Local property of localization and tensor product

Question

Let $M$ be an $R$-module, and let $U\subset R$ be a multiplicatively closed subset. Let $M_U$ be the localization of $M$ at $U$, and let $R_U$ be the localization of $R$ at $U$. Then we have the "well known" isomorphism $$ M_U\cong M\otimes_R R_U. $$

I could prove this by constructing concrete isomorphism with both direction.

But I heard that this isomorphism can be shown by universal property of localization and tensor product.

How can I do that? Thank you for your help.

Local property which I want to use is,

The ring homomorphism j : R → R maps every element of S to a unit in R* = S^ −1R. The universal property is that if f : R → T is some other ring homomorphism into another ring T which maps every element of S to a unit in T, then there exists a unique ring homomorphism g : R* → T such that f = g∘j.*

How can I show

$$ M\otimes_R R_U→M_U $$

and

$$ M×R_U→M\otimes_R R_U $$ preserves units in $U$?

Answer 1

You can't show this with this universal property, as it only refers to rings.
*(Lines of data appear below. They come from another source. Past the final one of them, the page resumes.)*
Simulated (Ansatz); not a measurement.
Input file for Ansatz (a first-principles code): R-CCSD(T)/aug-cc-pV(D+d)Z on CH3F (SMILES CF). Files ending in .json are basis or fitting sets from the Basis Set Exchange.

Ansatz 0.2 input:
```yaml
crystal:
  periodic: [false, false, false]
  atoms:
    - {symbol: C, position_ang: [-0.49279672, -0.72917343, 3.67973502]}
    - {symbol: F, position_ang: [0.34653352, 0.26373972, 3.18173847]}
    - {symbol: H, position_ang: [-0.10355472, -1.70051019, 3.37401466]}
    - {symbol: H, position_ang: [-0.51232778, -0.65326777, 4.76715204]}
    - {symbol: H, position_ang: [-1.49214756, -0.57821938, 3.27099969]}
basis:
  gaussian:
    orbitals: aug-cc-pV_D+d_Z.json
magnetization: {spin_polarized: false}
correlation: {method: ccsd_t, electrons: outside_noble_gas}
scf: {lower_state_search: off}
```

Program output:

However there is a universal property of $M_U$ which is:

The map $M\to M_U$ induces an isomorphism $\hom_R(M_U,N)\to \hom_R(M,N)$ for any $N$ such that every element of $U$ acts invertibly on $N$ (and of course every element of $U$ acts invertibly on $M_U$).

In other words, if $M\to N$ is a morphism, and every element of $U$ acts invertibly on $N$, then it extends uniquely to a morphism $M_U\to N$.

Now you can use this universal property to show that $M\to M\otimes_R R_U$ satisfies the same one. You'll have to use :

• the universal property of the tensor product;
• the universal property of $R_U$ as an $R$-module, not as a ring;
• the universal property of $R$ as an $R$-module;
• basic properties of the tensor product.